Turkey, Anzac Day, and Disappearing Religious Freedom

Turkey, Anzac Day, and Disappearing Religious Freedom, by Murray Campbell.

As Australia commemorates Anzac Day, Turkey is on the edge of democratic suicide, as her people vote on a referendum that will introduce sweeping changes to their constitution.

Since the failed coup d’état in July last year, President Recep Tayyip Erdogan has tightened his control over the country. Many thousands of people have been imprisoned, journalists arrested, and Christian missionaries deported. …

Turkey will in effect become an autocratic state. Many people also fear that Turkey is transitioning from being a secular state with a Muslim majority, to an Islamic State with a non-Muslim minority. …

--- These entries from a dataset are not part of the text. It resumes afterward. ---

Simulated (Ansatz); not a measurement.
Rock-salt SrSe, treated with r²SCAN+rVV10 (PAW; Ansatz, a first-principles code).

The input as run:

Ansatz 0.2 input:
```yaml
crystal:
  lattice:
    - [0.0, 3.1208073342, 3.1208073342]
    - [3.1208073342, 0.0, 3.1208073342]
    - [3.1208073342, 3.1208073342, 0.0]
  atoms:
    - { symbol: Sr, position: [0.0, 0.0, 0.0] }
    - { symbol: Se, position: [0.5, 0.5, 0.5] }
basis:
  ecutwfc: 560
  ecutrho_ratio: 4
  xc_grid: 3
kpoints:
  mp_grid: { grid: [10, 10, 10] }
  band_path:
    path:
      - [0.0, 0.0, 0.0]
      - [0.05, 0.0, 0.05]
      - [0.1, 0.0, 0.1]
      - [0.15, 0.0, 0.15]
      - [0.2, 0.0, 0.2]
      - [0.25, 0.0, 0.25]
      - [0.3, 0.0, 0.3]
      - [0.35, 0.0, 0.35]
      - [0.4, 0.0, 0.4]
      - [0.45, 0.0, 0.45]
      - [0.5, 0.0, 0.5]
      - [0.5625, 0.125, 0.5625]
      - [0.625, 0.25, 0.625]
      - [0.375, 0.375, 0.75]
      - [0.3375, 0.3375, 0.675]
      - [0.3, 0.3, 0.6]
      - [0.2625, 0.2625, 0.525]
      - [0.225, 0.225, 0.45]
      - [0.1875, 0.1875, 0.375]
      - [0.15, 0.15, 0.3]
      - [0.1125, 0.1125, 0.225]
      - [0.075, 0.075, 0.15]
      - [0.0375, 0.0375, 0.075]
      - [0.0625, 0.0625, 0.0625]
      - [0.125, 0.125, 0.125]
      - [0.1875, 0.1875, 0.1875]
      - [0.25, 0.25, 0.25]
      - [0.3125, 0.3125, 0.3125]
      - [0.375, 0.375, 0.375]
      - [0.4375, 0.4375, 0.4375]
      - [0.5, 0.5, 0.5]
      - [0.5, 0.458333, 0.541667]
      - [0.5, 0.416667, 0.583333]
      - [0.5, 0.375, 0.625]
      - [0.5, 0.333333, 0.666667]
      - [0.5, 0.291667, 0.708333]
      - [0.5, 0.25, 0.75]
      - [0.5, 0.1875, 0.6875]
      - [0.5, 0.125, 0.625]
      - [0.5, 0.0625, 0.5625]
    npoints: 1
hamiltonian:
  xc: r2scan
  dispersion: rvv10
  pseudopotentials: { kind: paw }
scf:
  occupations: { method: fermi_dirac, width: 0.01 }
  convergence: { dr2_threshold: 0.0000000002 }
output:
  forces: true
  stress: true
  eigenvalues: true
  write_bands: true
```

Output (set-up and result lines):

As the sun sets over the Bosphorus, we would be mistaken to think that Turkey’s situation is an isolated one, for all over the world we are seeing the expulsion of pluralist societies in favour of authoritarian secularism and religious monochromism.

Victoria:

When our nation adopted the language of secular, as in Section 116 of the Constitution, the intent was that the State would not create or be controlled by any given religious persuasion. Today, the language has been hijacked by popularists who allege religion has no place in the public square, whether in politics or education and even in the workplace. Such a position is not derivative of constitutional law or of reason, but the sheer and persistent belief in unbelief.

My own state of Victoria is the sharp edge of progressive politics in Australia, and it is so because authoritarian secularism has substantial sway culturally.

What is happening is this: society has begun limiting free speech in order to push out beliefs that don’t fit the current cultural milieu, and the intent is to fill that space with the agenda of the sexual revolution. What is true of Victoria is true for most other parts of Australia, and is happening across much of the Western world. The tensions are not ours alone, but with no greater zeal in Australia than what we are witnessing in Victoria. …

It is not as though the current Victorian Government is entirely anti-religion; rather, it wants a sanitised religion and for it remain outside public discourse. In other words, progressive politics wants religion controlled. …

The future is authoritarian secularism in Australia, and authoritarian Islam in Turkey:

A pluralist society, which Australia is, only continues so long as those in authority allow alternative views to be expressed publicly. The fact is that a State Government, and a number of mainstream political parties across the nation, are not only questioning freedom of religious practice, but have begun issuing policies to quell views and practices that don’t conform to the new morality. …

To the surprise of many, the global movement in the early 21st Century is not away from religion to irreligion or from faith to reason, but away from philosophical pluralism to both religious and secular authoritarianism.